EXCERPTS FROM A BOOK REVIEW:
Wavell Cowan’s New Book “Escaping an Evolutionary Dead-End” and His Zest for Scientific Thinking … a review by Nat Frothingham

Posted by the Montpelier Bridge on December 5, 2014 in 2014 Issue

“Inventor, thinker, scientist, businessman, problem-solver, active citizen, writer — Moretown, Vt. resident Wavell F. Cowan comes very close to being the ideal Renaissance man.”

“Now, Cowan has written a book drawing on his varied experiences as a scientist, inventor, businessman and active citizen. “Escaping an Evolutionary Dead-End” is Cowan’s meditation on the need to employ scientific thinking not just where scientific thinking has been typically employed. Yes, it’s Cowan’s view that we’re in a current dead-end rut. But he argues we can get out of that rut. And the question he asks is this, Why can’t we apply scientific thinking as we tackle such current social problems as education, the economy, health care and the environment?”

“Cowan is convinced of the power of rigorous scientific thinking and he wonders aloud about why scientific thinking has been confined to science. Says Cowan, “The scientist knows that every time he runs an experiment he will learn something. It’s the learning that allows you to take the next step. … But the world of politics is different. “No one wants to learn anything. They want to justify what they did. They want to justify what they are doing.”
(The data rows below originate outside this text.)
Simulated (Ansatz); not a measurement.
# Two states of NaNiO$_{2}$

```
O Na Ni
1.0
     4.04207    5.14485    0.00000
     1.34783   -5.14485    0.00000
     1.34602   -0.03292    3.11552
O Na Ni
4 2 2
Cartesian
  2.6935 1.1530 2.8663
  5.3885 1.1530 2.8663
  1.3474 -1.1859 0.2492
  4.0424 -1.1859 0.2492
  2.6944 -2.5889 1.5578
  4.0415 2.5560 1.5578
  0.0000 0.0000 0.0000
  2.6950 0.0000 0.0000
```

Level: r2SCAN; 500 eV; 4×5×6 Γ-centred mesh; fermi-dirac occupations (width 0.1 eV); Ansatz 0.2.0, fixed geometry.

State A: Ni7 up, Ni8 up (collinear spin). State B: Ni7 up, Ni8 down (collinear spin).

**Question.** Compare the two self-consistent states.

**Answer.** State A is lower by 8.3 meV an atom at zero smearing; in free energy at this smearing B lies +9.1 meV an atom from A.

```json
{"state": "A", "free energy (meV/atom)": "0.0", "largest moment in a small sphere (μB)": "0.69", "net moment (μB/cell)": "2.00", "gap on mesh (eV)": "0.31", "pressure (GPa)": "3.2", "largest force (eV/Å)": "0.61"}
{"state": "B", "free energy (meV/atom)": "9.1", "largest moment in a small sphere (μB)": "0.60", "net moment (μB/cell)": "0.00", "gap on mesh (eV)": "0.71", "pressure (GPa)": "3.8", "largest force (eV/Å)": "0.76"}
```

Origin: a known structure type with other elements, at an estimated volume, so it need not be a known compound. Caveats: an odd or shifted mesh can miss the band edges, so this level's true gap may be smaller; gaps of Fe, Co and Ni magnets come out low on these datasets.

“Today Americans are looking out at their country with profound skepticism.  Few traditional institu-tions — the free press, the church, the U.S. Congress, our once-great universities — have escaped serious criticism, even censure.

Wavell Cowan’s book comes along at a time of much-needed and serious introspection.  Is Cowan right in asserting that small is now better than large?  Is he right in arguing that we can adopt rigorous scientific thinking to address our difficult problems in education, the economy, health care and the environment?

Whether he is right or wrong on these issues is beside the point because the point is this: Cowan is raising critical questions that we dare not ignore.”